After all that was completed, vCenter connected and worked just fine. I had no data loss, which is what I wanted. But VUM did not work. I received ‘Failed to Load’ errors when looking at the VUM screens. A search of VMware’s KB articles and VMTN stated I needed to upgrade to VUM version 4.1 Update1, which I did. The problem persisted. All in all not a very good way to end the day.

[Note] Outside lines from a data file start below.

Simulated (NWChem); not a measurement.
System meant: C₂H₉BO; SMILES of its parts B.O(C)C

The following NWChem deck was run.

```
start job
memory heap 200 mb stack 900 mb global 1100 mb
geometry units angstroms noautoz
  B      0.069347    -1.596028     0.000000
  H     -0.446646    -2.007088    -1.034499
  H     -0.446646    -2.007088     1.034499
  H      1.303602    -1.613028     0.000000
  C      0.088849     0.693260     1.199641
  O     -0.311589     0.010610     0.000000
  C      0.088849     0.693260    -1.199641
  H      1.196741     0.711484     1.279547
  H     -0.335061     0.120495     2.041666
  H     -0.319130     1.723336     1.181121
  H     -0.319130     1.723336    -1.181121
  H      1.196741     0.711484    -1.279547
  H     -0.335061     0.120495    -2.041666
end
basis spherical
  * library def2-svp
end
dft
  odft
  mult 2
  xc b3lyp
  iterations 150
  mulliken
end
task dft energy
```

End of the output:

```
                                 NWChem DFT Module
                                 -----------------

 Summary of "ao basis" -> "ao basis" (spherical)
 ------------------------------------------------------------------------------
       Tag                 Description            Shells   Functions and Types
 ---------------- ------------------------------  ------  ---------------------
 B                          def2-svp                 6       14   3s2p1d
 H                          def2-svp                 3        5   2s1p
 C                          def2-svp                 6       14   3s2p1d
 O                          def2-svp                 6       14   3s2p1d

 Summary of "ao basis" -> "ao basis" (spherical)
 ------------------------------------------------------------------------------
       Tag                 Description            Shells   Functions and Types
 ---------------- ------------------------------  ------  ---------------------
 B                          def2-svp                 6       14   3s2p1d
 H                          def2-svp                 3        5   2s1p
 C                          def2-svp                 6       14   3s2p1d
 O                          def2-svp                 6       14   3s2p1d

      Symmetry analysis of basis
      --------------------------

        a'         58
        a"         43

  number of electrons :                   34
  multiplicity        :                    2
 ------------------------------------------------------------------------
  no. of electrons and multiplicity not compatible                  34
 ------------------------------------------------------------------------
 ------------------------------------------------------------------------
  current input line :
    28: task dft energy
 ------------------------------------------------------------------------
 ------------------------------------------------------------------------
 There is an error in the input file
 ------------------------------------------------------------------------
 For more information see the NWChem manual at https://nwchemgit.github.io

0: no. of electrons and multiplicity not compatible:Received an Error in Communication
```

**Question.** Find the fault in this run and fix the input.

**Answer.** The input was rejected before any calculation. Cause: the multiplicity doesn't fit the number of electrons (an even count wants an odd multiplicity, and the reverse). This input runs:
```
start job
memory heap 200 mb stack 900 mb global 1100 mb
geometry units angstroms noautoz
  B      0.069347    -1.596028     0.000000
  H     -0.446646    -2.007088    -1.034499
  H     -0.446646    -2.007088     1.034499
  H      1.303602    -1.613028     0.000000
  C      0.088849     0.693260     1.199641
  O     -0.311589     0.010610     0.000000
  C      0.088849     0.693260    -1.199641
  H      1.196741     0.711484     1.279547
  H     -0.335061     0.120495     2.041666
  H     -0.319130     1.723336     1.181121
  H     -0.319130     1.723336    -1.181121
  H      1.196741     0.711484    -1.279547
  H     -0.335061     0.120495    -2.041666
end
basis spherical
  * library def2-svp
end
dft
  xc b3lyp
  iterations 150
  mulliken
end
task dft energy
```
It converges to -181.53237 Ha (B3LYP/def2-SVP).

So I asked myself, is the VUM data all that important to me? In some ways it is, but in many it is just not that important, the same information is already on each ESX host (when updates occurred). So with this realization, I reinstalled VUM and choose to use a Fresh Database. Viola, VUM started working again. So apparently VUM encodes something into the database which caused this failure, but since the update data is retrievable from VMware, using the old database was not all that important to me.

For those who use VUM to upgrade VMs or have lots of hosts, VUMs database may be important to you but since I only use VUM for hosts and not VMs and I had other means to find the same data, it was not a huge issue. My major issue was preserving my vCenter database, which this method of migration did admirably.

So now do I remove MSSQL 2008 from my vCenter server or leave it. I choose to leave it as vCenter requires the SQL Native Client 10.0 and there is a chance if I remove all of MSSQL 2008, the client will also be removed as it is not a normal part of Windows 2008-R2 but I did remove the old data.

Catching Spam Redux

I get tons or email and quite a bit of it is SPAM these days. To combat this I use MailScanner with Postfix, ClamAV, and SpamAssassin. I also setup special mailboxs on all email accounts specifically so that the users can classify mail as either SPAM or if necessary as HAM. Once a week or so a process runs to learn from the SPAM folders. I thought that process was working quite well. It turns out I made a simple goof that has kept my SpamAssassin Bayesian Filter from being able to read my Bayesian database.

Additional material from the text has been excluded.